The light-bulb may have alit after a visit from one of the biggest of Israeli businessmen, he related. "He tried to convince me that the committee's recommendations would constrain his ability to do business in Israel. When I asked for an example, he said that if the recommendations were implemented he wouldn't be able to carry out a given acquisition for his business, even though it fit well with one of his other companies."

But if the big conglomerates were hit with ownership restrictions, the businessman explained to the concentration committee member, if he bought the company he wanted and made it a subsidiary of his business group he would not be able to exploit its natural synergy with his original company because both are publicly traded.

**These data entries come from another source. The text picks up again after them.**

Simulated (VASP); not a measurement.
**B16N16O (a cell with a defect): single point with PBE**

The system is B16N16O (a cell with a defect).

"To take advantage of synergies, assuming there were any, he'd have to technically merge the two companies. So I asked him why that would be a problem. Without missing a beat he said, 'My holding in the company would be diluted. It doesn't make economic sense for me.' He was saying that the merger would be good for the company and perhaps for the economy, but because it wouldn't be good for him personally, he wouldn't do it," the committee member told me.

Contained in that little anecdote is the story of economic concentration in Israel - the economy's domination by a handful of powerful figures with good connections - and the battle between the committee and the tycoons.

Prime Minister Benjamin Netanyahu and Finance Minister Yuval Steinitz must be applauded for establishing the panel, which is officially named "the Committee on Increasing Competitiveness in the Economy". They did not cringe at pressure from the moguls' pet newspapers, which sought to bury the committee or at the very least to cripple it. Two weeks ago Netanyahu and Steinitz, together with the Governor of the Bank of Israel, Stanley Fischer, addressed the public at a press conference to mark the official submission of the committee's recommendations. In it they described the terrific harm caused by the high degree of concentration in Israel to the economy, to competition and to democracy itself.

But Netanyahu and Steinitz do not yet understand the difference between the personal interests of a few wealthy businessmen and the interests of the business sector as a whole. They are still saying that the committee's recommendations must be "measured and balanced" for the sake of the business community. But they have it backward. The faster economic concentration is reduced, the better it will be for business overall.

A moment of candor from a banker

As soon as the committee issued its final recommendations, Steinitz hastened to meet publicly with the heads of Israel's banks to send the message that the Finance Ministry has not become anti-business.

What a strange move. Why did Steinitz think their interests were congruent with those of the business sector? Didn't it occur to him that part of the reason for the credit crunch, which the bank directors had warned was coming, was precisely because the banks lent so much of their capital to a handful of giant business groups that are now having difficulty borrowing more to pay the original loans?

A few days before Steinitz's meeting with the bankers, I had a meeting with a leading banker myself. I inquired about efficiency in the banking system. Among other things, I asked whether he agreed with me that surplus employees and other unnecessary expenses were costing Israel's banks an additional NIS 6 billion a year that forced up the price of fees and credit.

His answer left me aghast. He said he estimated the extra cost of banking inefficiency at closer to NIS 10 billion a year. Some of that additional expense, of course, can be blamed on the unions. But still.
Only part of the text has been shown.